On Fri, Apr 15, 2011 at 09:37:25PM +0200, Michael van Elst wrote:
> On Fri, Apr 15, 2011 at 12:38:10PM -0400, Thor Lancelot Simon wrote:
> 
> > > Actually that's exactly your statement. Moving scripts out of the
> > 
> > Sure -- those are some of the words I said.
> > 
> > As I pointed out in the text you snipped, and saw little purpose to
> > pointing out a second time in my second response (since, after all,
> > what's the point, if you're just going to snip it again) interpreter
> > input for a Turing-complete programming language just falls into a whole
> > different category
> 
> ... than reading a config file that specifies a script for a
> turing-complete programming language to be run.

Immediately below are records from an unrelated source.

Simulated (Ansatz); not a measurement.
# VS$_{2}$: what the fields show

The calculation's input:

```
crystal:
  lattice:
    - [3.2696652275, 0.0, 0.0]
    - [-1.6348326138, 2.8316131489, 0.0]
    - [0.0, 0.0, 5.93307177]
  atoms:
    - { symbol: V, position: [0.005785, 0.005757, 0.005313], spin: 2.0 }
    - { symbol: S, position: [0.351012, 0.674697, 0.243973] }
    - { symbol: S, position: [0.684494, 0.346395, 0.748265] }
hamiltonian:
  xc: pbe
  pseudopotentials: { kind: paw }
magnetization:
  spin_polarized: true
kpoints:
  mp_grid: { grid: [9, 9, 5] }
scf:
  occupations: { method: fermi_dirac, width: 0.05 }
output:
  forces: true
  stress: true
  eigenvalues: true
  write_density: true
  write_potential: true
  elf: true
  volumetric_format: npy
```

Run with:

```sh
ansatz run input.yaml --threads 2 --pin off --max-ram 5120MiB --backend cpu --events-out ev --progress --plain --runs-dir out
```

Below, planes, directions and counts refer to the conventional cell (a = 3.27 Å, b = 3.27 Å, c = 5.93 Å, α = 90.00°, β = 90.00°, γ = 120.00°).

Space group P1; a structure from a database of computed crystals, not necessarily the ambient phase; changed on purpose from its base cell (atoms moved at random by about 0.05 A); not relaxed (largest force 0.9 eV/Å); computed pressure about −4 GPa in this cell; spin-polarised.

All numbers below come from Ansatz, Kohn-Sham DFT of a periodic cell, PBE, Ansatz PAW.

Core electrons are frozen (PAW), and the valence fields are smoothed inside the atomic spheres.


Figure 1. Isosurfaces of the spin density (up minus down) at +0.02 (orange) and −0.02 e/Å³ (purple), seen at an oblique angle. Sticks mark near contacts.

No, of course not!  Clearly, you cannot allow daemons which can be
configured in such way to be dynamically configured.  Anything that
lets you feed new input to that Turing-complete interpreter cannot be
allowed.

Let me try to offer a concrete example.  For reasons to do with other
people's proprietary information, I'm going to have to handwave more
of this than I'd like.

Let's say you have a system -- like many embedded NetBSD systems I've
built -- where the system runs at security level 2 (so filesystems
cannot be remounted while the system's up), and all filesystems are
mounted either "noexec nodev" or read-only.

One principal aim is to backstop other security measures in case of
either design or implementaton level failures, by attempting to ensure
that even if an attacker can alter the system's runtime configuration
in unauthorized and transient ways, it is very difficult for him to
actually compromise the system executables in order to make that
compromise survive a reboot and a configuration restore.  Pretty
garden-variety TCB stuff, really: ensure there is a trusted set of
executables you can use to bootstrap the rest of the system back to
a known good state.

The problem becomes preventing any modification to the system which
could cause filesystem contents to be modified early in the boot
process while the system is at securelevel 0.

There are daemons that are really troublesome in this context.  You
have pointed out inetd as one.  Fortunately, most systems these days
can get away without inetd, or with an unmodifiable inetd configuation.

Another is syslogd, which I'll use as an example.  How to arrange to
not need to modify the main syslogd configuration -- which can contain
syntax allowing arbitrary files to be overwritten, and executables to
be run, at boot time -- without completely eviscerating syslogd?  But
most embedded systems do need to be able to network-log.

This turns out to be pretty simple.  Just add a command line flag to
syslogd which specifies a second configuration file, read after the
first, which has an extremely restricted syntax and can only add new
network endpoints for logging.  The main syslog configuration file goes
somewhere that isn't writable, and (this particular example of) the
problem is solved.

Similar approaches can be quickly and efficiently taken with the other
daemons a particular system requires, and the other daemons usually
invoked at boot time simply removed by manipulating the setlists
when building product images.

The shell, as a general purpose command interpreter, is not so easily
beaten into submission.  You don't want to let it get run early in the
boot process unless you know *exactly* what the input will be and
know that no more can be added.

This is why I want the shell programs run at securelevel 0 during the
boot sequence moved to somewhere I can easily mount read-only, like
the other filesystems on which executables run at securelevel 0 are
mounted.  As a practical matter, it makes life easier and makes it
possible to continue to leverage the flexible NetBSD 'rc' system
rather than replacing /etc/rc with an actual executable or with a
single old-style read only shell script.  Having been down this road
many times, it's my opinion that it'd save time and make life more
convenient for people trying to do the same kind of thing I often do.
Go ahead, mock me for trying to offer the benefit of my experience with
this issue.  That's certainly your right.

Why you're so upset about this that you find it necessary or productive
to do so, however, I honestly do not know.